Server 2019 randomly DNS stops
-
DNS stops working randomly although the services continue to run. Cannot ping any external hosts.
First began last November, sometimes it happens multiple times per day sometimes it only happens once a week.
One Server 2019 (standard 1809) host with two vms, one AD, DNS, DHCP and file shares the other is an RDP server. A reboot of the host always gets it working again, a reboot of the AD vm doesn't (which I think is odd).
NTP time is out by -00.0016250ms and seems to be stable.
I do see this in my RMM when it goes and then opens when it comes back.Monitor: Port Closed Port closed.PortNo : '53', Protocol : 'TCP', ServiceName : 'DNS(dns.exe)
It happened just now and I ran
nltest.exe /dsregdns
As I had a load of NETLOGON errors in event viewer and it said to run that. It then started working again (this is the first time I've run that and first time I got it working again without a reboot).
I also have an inkling that it is when the w32time services runs as that does sometimes appear to be running when it goes.
Any ideas or experience with something like this shared would be much appreciated.
-
I run into this all the time. So far no resolution.
But to get back running again, I run this, and it works every time. I believe I suffer from DNS poisoning very often and I don't know why. If you are suffering the same, give it a try and report back. This is NOT the same as ipconfig /flushdns.
dnscmd /clearcache
You can also do this from the UI:
-
Thank you for the info, much appreciated. It just went again and I tried this with no joy. w32time service was not running this time.
I tried running this again as well but it didn't help either..
nltest.exe /dsregdns
This is the wording of the Ping response. I did a net start/stop on dns too
Ping request could not find host bbc.co.uk. Please check the name and try again.
Went for a host reboot in the end.
-
Event logs, dns event logs? What do they say?
-
@Obsolesce Lots of informational logs but not error or critical logs. I've looked through those and most of them say "I can't find x" because no DNS.
There are a lot of informational logs for directory sync but I'm not able to spot any specific events that look like a trigger.
-
Before going off on tangents, are you 100% sure that AD DNS is properly set up for your environment?

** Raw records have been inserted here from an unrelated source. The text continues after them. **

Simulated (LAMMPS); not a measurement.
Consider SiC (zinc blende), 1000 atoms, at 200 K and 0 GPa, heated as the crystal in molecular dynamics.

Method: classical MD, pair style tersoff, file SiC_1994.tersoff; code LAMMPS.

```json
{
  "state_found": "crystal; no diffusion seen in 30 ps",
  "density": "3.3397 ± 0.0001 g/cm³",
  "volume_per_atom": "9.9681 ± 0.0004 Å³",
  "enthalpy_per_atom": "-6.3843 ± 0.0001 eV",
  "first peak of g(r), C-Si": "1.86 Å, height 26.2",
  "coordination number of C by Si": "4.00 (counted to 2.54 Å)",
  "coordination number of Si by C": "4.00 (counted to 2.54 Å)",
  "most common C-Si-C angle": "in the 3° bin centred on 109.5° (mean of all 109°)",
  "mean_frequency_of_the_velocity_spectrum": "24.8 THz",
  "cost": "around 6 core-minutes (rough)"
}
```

-- DHCP is only serving your Domain DNS servers with the leases
-- Clients are ONLY attempting to use the Domain DNS
-- DNS server / Domain Controller is set to loopback on the NIC
-- DNS forwarders are set to reliable, known external DNS (nothing internal on the forwarders)It's strange that a full host reboot fixes things while rebooting the guest / DC doesn't.
Could there be a firewall / edge device in the mix that's blocked based on source or rate-limiting and the extra time taken by rebooting the whole host is enough to allow it to clear it's block list / criteria?
There's a whole lot of funky things that could be happening here.....
-
@notverypunny said in Server 2019 randomly DNS stops:
DNS server / Domain Controller
No I inherited this unfortunately ! I'm sure we've all been here..
- DHCP scope is configured with Router, DNS Servers (as the AD DNS ONLY) and DNS domain name of domain.co.uk - I mean it looks correct.
- Clients get DNS from AD DNS server through DHCP as above and to my knowledge noone is capable of changing it on their desktops.
- AD DNS server isn't set to loopback no, its set to its own IP (which is what I thought was properly configured)
- Forwarders are set to Google and OpenDNS
I totally agree about the host reboot thing, its is in my opinion the most puzzling thing. Maybe I should retest that theory encase the times it hasn't worked is a fluke...the internet is a wireless link provided by a small ISP here in the UK and I'm not familiar with their service.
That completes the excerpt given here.